Energizing Your Marriage in the Second Half
For some couples, the "empty nest" brings feelings of loneliness and loss. For others, this season represents the opportunity to experience life as a twosome again. As you adjust to the empty-nest years, some wise strategies can help you make the most of your marriage and your life together.
- Let go of past marital disappointments, forgive each other and commit to making the rest of your marriage the best. Are you willing to let go of unmet expectations and unrealistic dreams? Or your mate's little irritating habits that don't seem to be disappearing? Giving up lost dreams and overlooking each other's imperfections are positive steps toward forgiving past hurts and moving on in your marriage.
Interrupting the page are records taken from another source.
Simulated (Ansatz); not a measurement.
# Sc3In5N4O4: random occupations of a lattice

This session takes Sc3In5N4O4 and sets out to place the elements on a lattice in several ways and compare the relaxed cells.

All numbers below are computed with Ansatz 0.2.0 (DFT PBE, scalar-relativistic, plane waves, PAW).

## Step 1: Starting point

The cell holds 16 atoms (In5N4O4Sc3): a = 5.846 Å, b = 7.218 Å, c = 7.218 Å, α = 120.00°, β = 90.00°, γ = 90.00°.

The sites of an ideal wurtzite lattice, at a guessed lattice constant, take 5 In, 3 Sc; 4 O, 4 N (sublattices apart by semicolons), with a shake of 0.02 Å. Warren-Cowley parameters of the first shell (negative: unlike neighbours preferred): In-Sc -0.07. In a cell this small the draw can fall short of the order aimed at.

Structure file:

- Create a marriage that is partner-focused rather than child-focused. The tendency, once the kids leave, is to focus on new activities rather than on each other, but these activities can keep you from crafting a more intimate relationship. Try to focus more time and attention on your spouse.
- Maintain effective communication that allows you to express your deepest feelings, joys and concerns. Sometimes what worked when the kids were home doesn't work as well now that the kids are gone. After all, you always had the children to talk about. Now that it's just the two of you, you might need to upgrade your communication skills.
- Use anger and conflict creatively to build your relationship. With the kids gone, many couples find that issues they assumed were resolved resurface. Certain negative patterns of interaction that developed over the years can be deadly for an empty-nest marriage. Learn how to deal with issues and process anger in ways that build your relationship.
- Build a deeper friendship and enjoy your spouse. Now is a great time to deepen your friendship with each other and stretch your boundaries to prevent boredom. Think of ways to put more fun in your marriage.
- Renew romance and restore a pleasurable sexual relationship. Many people assume that as people grow older they lose interest in sex, but our survey results suggest otherwise. The quality of your love life is not so much a matter of performance as it is an integral part of the relationship. Take care of your health and renew romance even while acknowledging the inevitable changes that come with aging.
- Adjust to changing roles with aging parents and adult children. Release your children, then reconnect with them on an adult level. At the same time, your relationship with your parents may need a little altering, too. The effort you expend in forging better relationships with loved ones on both ends of the generational seesaw is well worth it.
- Evaluate where you are on your spiritual pilgrimage. Research indicates that most people, as they age and consider death, become more religious because they think more about what it all means. Why not consider this time of transition as an opportunity to talk more openly and regularly about your relationship with Christ: what it means, why it matters, and what it means for your marriage? Take time to serve others, too, and pass along some of the wisdom you have gained.
Marital success comes through daily struggles, making unselfish choices and being willing to forgive each other. Little steps, if taken in good faith, can turn the tide. So no matter what challenges you previously faced, the second half can be a time of incredible fulfillment, a time of learning about God's long-term plans for your marriage. It's a great time to create a vision for the rest of your life together and to make that vision a reality. Trust us, the second half can be the best!